Back in his native country Kapitza had to build up a new institute from scratch. Nevertheless, in 1938 he surprised the physics community by the discovery of the superfluidity of helium, implying that the internal friction (viscosity) of the fluid disappears below 2.2 K (the so-called lambda-point of helium). The same discovery was made independently by Allen and Misener at the Mond Laboratory. Later Kapitza has pursued these investigations in a brilliant way, at the same time guiding and inspiring younger collaborators, among whom we remember the late Lev Landau, recipient of the physics prize 1962 “for his pioneering theories for condensed matter, especially liquid helium”. Among Kapitza’s accomplishments we should also mention the method he developed for producing very strong magnetic fields.

Kapitza stands out as one of the greatest experimenters of our time, in his domain the uncontested pioneer, leader and master.

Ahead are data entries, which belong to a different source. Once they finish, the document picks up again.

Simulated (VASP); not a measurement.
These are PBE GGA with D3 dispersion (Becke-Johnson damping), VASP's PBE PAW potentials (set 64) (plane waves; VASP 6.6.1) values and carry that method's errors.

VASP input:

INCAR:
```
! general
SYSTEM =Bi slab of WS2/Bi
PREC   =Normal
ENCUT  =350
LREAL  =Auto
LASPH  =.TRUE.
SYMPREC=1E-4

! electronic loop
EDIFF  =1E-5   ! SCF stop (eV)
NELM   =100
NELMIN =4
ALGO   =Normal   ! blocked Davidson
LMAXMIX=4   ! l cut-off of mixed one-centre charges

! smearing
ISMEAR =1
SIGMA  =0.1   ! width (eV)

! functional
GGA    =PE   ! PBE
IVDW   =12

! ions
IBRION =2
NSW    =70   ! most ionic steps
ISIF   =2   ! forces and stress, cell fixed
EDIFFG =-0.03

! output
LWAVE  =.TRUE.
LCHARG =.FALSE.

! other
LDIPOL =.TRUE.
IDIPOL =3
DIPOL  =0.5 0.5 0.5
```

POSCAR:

We now move from the Institute of Physical Problems, Moscow, to Bell Telephone Laboratories, Holmdel, New Jersey, USA. Here Karl Jansky, in the beginning of the thirties, built a large movable aerial to investigate sources of radio noise and discovered that some of the noise was due to radio waves coming from the Milky Way. This was the beginning of radio astronomy that has taken such an astounding development after the second World War – as an illustration let me recall the discovery of the pulsars, honoured with the physics prize 1974.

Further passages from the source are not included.